The recent BBC documentary on the Gujarat anti-Muslim violence of 2002 and Narendra Modi revealed two important and unknown facts. First, in 2002 the British High Commission in Delhi carried out an inquiry in Gujarat, and on the basis of that inquiry, it submitted a report to the British foreign office in London. That report said, “Narendra Modi is directly responsible”. The second important fact revealed by the BBC is that Jack Straw, who was the British foreign secretary at the time, was deeply concerned about what he was hearing from his diplomats about Modi and the violence. In a video interview published by The Wire on January 21, 2023, Karan Thapar spoke to Straw about the report, why it was conducted and if he conveyed his concerns to the Indian government, led at the time by A.B. Vajpayee. The following is a transcript of the interview, edited lightly for style, clarity and syntax.
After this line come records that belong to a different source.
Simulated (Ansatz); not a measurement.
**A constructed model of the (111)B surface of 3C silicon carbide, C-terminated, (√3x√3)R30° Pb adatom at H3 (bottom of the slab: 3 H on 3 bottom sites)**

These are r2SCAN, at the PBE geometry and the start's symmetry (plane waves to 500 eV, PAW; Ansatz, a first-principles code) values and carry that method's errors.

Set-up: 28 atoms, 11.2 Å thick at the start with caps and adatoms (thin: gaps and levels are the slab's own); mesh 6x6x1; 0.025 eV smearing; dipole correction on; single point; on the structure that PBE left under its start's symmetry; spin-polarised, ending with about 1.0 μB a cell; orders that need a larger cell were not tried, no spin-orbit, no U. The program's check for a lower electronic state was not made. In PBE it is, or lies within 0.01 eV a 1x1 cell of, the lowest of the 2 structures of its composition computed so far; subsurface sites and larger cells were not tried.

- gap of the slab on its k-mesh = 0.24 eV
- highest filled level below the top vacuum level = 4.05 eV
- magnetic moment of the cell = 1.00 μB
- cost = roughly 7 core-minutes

Joining me now from Britain is Jack Straw to talk about that foreign office report and also to talk about his concerns in 2002 when he was British foreign secretary. Mr Straw, let me start with what the foreign office report reveals, according to the BBC documentary, before I come to your thoughts and concerns in 2002, when you were foreign secretary.
First of all the BBC says the report said that the extent of the violence was “much greater than reported”. More importantly, the report said this was a “systematic campaign of violence” and it had all the “hallmarks of ethnic cleansing”. How did you respond when you heard that your own diplomats believed ethnic cleansing was happening in Gujarat under Narendra Modi’s chief ministership?
Well, I have long been very familiar with the history of India and Independence in 1947 and the communal violence which then took place. And indeed, I was in India – amongst many other visits – in 1992, when there was a demonstration against the Ayodhya mosque that led to communal riots. We were caught up in it, sitting in a vehicle as the police and rioters in Mumbai were throwing rocks at each other. So, I’m familiar with some of the background.
When this [Gujarat violence] happened, of course, the first concern that all of us had was for the 58 Hindu victims of the fire on the train which was actually coming from Ayodhya and of their families. Of course, we were very concerned about that. But very quickly after that, I mean that appears to have been an accident – but no one’s quite sure, it may be arson. But very quickly after that, there were suggestions that it was arson, that this was all got up by Muslim extremists and then that was a kind of trigger for communal violence. And certainly, there were a lot of reports of the police being unwilling to get involved in sorting out intra-communal violence which was taking place, really, across the state of Gujarat, until it was too late.